Monday, May 2, 2011

UltraESB implements clustering

You may already know from Asankha's blog or from the New item that we have released the 1.4.0 version of the UltraESB few hours ago, and I was waiting and waiting to write about this awesome clustering implementation that I have done for the UltraESB 1.4.0

The story begins with the decision to use ZooKeeper for the clustering implementation, which is what Asankha was initially suggesting me. I've done few feasibility studies and found it to be just right for the clustering implementation that I have been dreaming for years. Why I said I was dreaming is that, most of the ESB implementations out there have not identified the 2 main concerns of clustering;


  • Group coordination

  • State replication
to be different and they failed to keep those 2 concerns nicely separated. What I believe is that these 2 concerns of clustering needs to be managed separately and hence implemented with right amount of isolation yet integrating them together to work nicely. It is like spice or salt for food, you need that but only the just right amount, too less or too much gives you trouble. I have explained about this in more detail in my Clustering Part I article.

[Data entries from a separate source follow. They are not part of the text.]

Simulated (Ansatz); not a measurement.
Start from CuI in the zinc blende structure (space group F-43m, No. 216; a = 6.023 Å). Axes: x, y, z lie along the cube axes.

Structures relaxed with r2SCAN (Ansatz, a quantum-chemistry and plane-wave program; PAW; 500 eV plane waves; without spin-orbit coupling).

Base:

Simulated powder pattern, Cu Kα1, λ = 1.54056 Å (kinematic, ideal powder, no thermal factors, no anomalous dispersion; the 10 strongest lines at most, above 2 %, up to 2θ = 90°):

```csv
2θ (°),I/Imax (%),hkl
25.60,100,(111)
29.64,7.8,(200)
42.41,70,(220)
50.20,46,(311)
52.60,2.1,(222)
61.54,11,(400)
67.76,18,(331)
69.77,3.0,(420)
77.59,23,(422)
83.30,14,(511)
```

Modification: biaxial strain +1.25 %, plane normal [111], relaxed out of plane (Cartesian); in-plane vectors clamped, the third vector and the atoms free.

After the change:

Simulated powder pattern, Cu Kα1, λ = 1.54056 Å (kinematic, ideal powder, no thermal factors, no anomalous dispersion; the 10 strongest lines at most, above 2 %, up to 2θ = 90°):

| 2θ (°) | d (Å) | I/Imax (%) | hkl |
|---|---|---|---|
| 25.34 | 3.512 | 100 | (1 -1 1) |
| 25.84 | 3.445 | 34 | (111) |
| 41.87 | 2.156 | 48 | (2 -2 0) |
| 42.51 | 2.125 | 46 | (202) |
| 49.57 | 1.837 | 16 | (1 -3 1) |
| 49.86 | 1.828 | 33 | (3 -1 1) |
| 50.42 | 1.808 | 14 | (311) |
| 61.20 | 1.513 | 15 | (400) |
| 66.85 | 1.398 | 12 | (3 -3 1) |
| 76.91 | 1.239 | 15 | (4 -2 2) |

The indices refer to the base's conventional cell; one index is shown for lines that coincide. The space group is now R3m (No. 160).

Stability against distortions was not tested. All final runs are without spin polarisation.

As explained in the above article UltraESB has cleanly separated the group coordination and cooperative control aspect of the clustering and that has been implemented with using ZooKeeper. On top of this we have written a command framework to command the complete cluster in one go, which enabled us to implement several set of cluster wide management controls.

First and the most important/useful cluster management command that is available on the UltraESB is the Round-Robin graceful restart of the nodes in the cluster. One of the major concerns on the modern ESB clusters was to managing the maintenance restarts without affecting the availability. I haven't come across any ESB out there including commercial once which provides a single control to do the maintenance restart with zero down-time of the service and zero message loss of the system. UltraESB guarantees this with the above operation. Restart being a graceful it guarantees that any node will not restart without serving all the messages it accepted, and the nodes in the cluster are being restarted in a round robin fashion makes sure that the system do not have a state where it doesn't have any live node to dispatch the message to, even if the cluster is just 2 nodes.

One key feature of the new 1.4.0 release is it's web based management console, which I will keep to a separate blog, but I had to mention it here to show you the one of 2 options available for you to try out this in action. So the first option is using the console Cluster Control Panel as shown below;

The other option is to use the jconsole. Which lead me to say a word on the improvements that we have done on the JMX management aspect of the ESB. Now we are using all new MXBeans and not MBeans, and that helped us a lot in improving the management. Will talk about all those on a separate article on the console and its implementation.

Apart from that this command framework enables you to turn on/off sequences, endpoints and proxy services in the complete cluster in one go. Not just that but you could write your own control commands to the UltraESB cluster too and use them in your solution to command the complete cluster.

If you are seeking to try it out the Clustered deployment of UltraESB and control commands is all what you need to go through. You may run the console using the uconsole.sh or uconsole.bat and see this in action in the console too.

That was about group coordination, and then I have evaluated several frameworks for implementing the state replication as that is a significant part of a good clustering implementation and many aspects like scalability and performance measures has to be taken into account when developing such a replication framework. We found the ehCache to be a good fitting distributed cache which can be used to implement state replication, but that used some kind of multi-casting based peer discovery to discover cache peers and we didn't want to rely on that as on cloud it is giving trouble and may not be scalable in a considerably big cluster. There we have used the right amount of salt and use the underlying ZooKeeper based coordination to discover the cache peers of distributed ehCache, thanks to ehCache it had a flexible API and the peer discovery was plugable. I am planning to write a complete article on this aspect of clustering later as the Clustering Part - II and once I am done with it, I will share the link as a comment too.

With that it brings me to the end of the story. Stay tuned to hear more about the UltraESB 1.4.0 and its newly born uconsole.